Monday, July 03, 2006
Aging - Some Thoughts
When I was a boy, I felt as if everyone had always been just the way I saw them. Of course they told me that they had once been little boys and girls, but I could not imagine how that “old” person in front of me could ever have been young. My grandfather had always been a stern, gray old man. My father had always been a big, loud, family man. I had always just been me, a kid.
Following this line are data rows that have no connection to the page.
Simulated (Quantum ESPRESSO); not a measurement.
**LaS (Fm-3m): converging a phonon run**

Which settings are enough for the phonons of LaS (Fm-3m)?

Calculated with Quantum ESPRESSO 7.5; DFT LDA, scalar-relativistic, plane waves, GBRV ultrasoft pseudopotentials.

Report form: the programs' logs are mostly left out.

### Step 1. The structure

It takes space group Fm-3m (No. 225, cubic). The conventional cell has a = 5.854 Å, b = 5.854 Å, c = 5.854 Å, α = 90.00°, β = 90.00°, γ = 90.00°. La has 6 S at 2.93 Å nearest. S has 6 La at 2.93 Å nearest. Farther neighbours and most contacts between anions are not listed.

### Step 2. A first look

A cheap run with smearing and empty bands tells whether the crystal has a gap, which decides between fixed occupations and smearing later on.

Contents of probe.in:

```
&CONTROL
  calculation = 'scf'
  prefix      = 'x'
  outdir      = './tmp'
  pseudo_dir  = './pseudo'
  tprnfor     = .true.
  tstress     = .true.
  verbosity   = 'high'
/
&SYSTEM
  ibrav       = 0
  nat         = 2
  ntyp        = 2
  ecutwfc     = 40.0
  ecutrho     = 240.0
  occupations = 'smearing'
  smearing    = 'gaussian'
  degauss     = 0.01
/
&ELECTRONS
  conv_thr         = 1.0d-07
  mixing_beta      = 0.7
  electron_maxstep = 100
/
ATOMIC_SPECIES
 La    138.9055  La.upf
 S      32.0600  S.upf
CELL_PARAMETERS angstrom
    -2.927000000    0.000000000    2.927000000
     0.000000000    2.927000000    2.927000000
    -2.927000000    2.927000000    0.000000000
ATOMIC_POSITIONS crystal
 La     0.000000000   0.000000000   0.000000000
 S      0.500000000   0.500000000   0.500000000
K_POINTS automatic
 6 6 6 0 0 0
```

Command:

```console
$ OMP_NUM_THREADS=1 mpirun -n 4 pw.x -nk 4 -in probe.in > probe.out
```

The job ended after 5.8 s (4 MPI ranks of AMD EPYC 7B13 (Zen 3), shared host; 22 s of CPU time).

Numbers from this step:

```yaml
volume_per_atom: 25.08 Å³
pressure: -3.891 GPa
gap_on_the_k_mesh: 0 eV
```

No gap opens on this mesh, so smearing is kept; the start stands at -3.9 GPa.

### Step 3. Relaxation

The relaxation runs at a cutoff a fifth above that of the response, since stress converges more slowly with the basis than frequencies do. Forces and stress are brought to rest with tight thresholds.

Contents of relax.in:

I began to realize that I changed rather quickly from little boy to teen to young man. It took many more years before I realized that my parents and grandparents had grown older as well. It was only recently that I realized I am as old as that stern, gray, old man who was my grandfather. I am much older than the big, loud, family man who shepherded me through my childhood. My dad was 41 when I graduated from high school. I was 55 this year when my son Charles graduated.
I welcome the idea of dying and going to heaven to be with God forever. I dread the inexorable decay of my body as I grow older. I embrace the lessons I am being taught. I cherish my bits of hard won wisdom. I pray that this dying body will be an ever present reminder of this world, and the ways of the world, which will pass away. It is my spirit, and the works of my spirit which God enables, that will remain forever. In my heavenly home, I will be cloaked in a new body. It will be better by far than any I have had in this life. I pray I will use wisely the brief time remaining to me on this earth. I pray that I will join all of you, when we are finally home.